Teslawisher
Member
I really am hoping that the 40 kWh Model S can go more than 100 miles in normal mode without hypermiling, if it cannot, it really will mean that the cheapest Model S worth buying is the 60, and will further cement the idea that electric cars worth owning are too expensive for the average person.
*Bold is mine.
I'm not sure that's quite an accurate statement. Maybe "current" electric cars worth owning... But, we all know the S isn't really designed for the average person. What average person (depends on your definition of average, I guess) buys a car that STARTS at $50k (after rebate). The average person car is the GenIII. Then, that statement will become completely inaccurate.
- - - Updated - - -
I would ignore the EPA numbers, personally. They won't reflect real-world usage.
The performance numbers provided by Tesla are far more useful. Here's the range graph for the 85 kWh pack.
View attachment 9074
Tesla will no doubt provide similar information for the smaller packs, but for now just scale the numbers by the pack capacity - should be pretty darn close.
How does the EPA come to it's new calculations? Do they include some type of real-world driving method?
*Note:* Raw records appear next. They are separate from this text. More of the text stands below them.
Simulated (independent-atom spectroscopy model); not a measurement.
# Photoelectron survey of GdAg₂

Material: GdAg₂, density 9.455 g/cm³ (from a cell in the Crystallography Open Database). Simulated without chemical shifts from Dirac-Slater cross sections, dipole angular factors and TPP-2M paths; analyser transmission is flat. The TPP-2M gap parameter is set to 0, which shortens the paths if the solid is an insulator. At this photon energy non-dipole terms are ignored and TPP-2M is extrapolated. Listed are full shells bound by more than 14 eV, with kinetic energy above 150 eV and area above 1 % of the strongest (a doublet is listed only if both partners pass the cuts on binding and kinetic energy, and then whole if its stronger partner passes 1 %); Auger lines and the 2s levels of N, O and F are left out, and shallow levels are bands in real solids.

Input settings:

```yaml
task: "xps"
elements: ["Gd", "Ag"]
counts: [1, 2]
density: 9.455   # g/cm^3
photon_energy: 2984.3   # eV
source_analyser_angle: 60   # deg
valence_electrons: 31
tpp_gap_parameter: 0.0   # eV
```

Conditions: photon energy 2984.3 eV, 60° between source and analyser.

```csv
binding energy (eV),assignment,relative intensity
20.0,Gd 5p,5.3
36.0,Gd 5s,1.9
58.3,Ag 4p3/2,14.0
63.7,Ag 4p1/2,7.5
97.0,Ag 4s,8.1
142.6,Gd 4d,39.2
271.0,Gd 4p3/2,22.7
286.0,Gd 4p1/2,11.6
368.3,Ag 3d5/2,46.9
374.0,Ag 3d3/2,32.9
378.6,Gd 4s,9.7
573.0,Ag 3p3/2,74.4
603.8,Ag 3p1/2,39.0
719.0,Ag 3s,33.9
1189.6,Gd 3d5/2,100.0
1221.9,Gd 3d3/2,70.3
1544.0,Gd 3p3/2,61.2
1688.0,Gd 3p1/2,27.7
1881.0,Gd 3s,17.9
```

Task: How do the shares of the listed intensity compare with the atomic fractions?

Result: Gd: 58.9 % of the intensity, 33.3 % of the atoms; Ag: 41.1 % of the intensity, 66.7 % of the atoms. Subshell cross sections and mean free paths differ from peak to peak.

I average 45 mph, but thats 25 in the neighborhood, 55 on the highway, 45 in town, 70 on the interstate, lots of starts and stops, sometimes just me, sometimes the whole family, summer vs winter (I'm in Illinois), sometimes driving calm, mostly average, and on occasion am aggressive, etc. I don't think I could get any kind of accurate judge on range from a constant speed chart. Would the EPA rating be a closer or better approximation?